Cranbrook is one of the world’s leading centers of education, science, and art. Comprising a graduate Academy of Art, contemporary Art Museum, House and Gardens, Institute of Science, and Pre-K through 12 independent college preparatory Schools, Cranbrook welcomes thousands of visitors and students to its campus each year. In 1904, Detroit philanthropists George and Ellen Booth purchased a run-down 174-acre farm in Bloomfield Hills, named it Cranbrook after the English town the Booth family hailed from, and immediately began improving the property by laying in roads, grading hillsides, creating lakes, erecting farm buildings and initiating a massive planting campaign to cover the barren rolling terrain. Today, Cranbrook’s 319-acre campus features the work of world-renowned architects. Critics have called Cranbrook "the most enchanted and enchanting setting in America" and in 1989, it was designated a National Historic Landmark.

We invite scientists to sample biota living in aerial, vegetation, surface, soil/sediment and aquatic habitats, creating a three-dimensional understanding of biodiversity across the suburban woodland landscape. The success of a BioBlitz depends greatly on the knowledge and enthusiasm of the participating scientists. We anticipate including members of the public in activities such as visual surveys of macro-biota, live-trapping small animals, identifying bats with ultrasonic sensors, mist-netting, light and pitfall-trapping arthropods, netting aquatic invertebrates, and the like. 

What would you suggest we do to survey your favorite/focal taxon? Will you join us and lead a small team to accomplish that? 

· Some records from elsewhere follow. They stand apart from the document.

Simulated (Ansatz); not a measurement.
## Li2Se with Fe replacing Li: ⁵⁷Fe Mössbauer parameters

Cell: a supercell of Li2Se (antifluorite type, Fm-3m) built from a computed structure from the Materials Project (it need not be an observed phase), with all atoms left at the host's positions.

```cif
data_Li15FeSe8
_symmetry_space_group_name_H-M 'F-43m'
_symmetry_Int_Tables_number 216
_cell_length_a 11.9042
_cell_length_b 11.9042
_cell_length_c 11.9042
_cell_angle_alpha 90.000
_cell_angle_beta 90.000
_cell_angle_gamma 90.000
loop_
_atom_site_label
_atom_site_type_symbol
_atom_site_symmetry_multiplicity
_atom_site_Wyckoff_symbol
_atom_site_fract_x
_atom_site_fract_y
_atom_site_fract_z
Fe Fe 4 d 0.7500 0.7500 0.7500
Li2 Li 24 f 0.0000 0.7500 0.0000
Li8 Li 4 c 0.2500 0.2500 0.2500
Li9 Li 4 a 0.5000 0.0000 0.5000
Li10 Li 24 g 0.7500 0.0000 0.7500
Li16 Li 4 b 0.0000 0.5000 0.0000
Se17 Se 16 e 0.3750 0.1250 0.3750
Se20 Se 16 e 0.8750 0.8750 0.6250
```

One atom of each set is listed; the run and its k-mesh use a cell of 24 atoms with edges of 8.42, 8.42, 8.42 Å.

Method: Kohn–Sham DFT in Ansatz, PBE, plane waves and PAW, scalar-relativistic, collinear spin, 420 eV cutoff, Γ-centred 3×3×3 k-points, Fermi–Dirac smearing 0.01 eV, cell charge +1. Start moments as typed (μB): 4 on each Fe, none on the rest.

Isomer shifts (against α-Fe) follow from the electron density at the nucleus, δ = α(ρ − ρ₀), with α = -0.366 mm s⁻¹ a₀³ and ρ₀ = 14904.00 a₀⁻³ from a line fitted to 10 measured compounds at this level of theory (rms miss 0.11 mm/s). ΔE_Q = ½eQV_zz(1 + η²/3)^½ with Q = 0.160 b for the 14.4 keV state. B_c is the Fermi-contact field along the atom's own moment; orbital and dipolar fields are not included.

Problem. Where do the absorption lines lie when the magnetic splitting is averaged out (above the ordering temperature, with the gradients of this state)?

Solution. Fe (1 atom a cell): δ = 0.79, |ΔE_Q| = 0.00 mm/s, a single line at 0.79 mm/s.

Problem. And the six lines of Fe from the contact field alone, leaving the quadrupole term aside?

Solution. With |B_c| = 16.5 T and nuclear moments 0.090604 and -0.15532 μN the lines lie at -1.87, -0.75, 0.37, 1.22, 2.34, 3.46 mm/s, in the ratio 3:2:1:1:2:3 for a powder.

We also seek scientists and naturalists interested in gathering environmental and habitat information. Concurrent with the BioBlitz inventory, we will host a Biodiversity Festival, which will include public presentations about biodiversity, demonstrations of field technology, live animal programs, and exhibits ranging from global biodiversity to local nature photography. A BioBlitz is a wonderful opportunity for scientists to involve the public in hands- on field work while collaborating with other scientists and land management agencies and learning about possibilities for future research at Cranbrook.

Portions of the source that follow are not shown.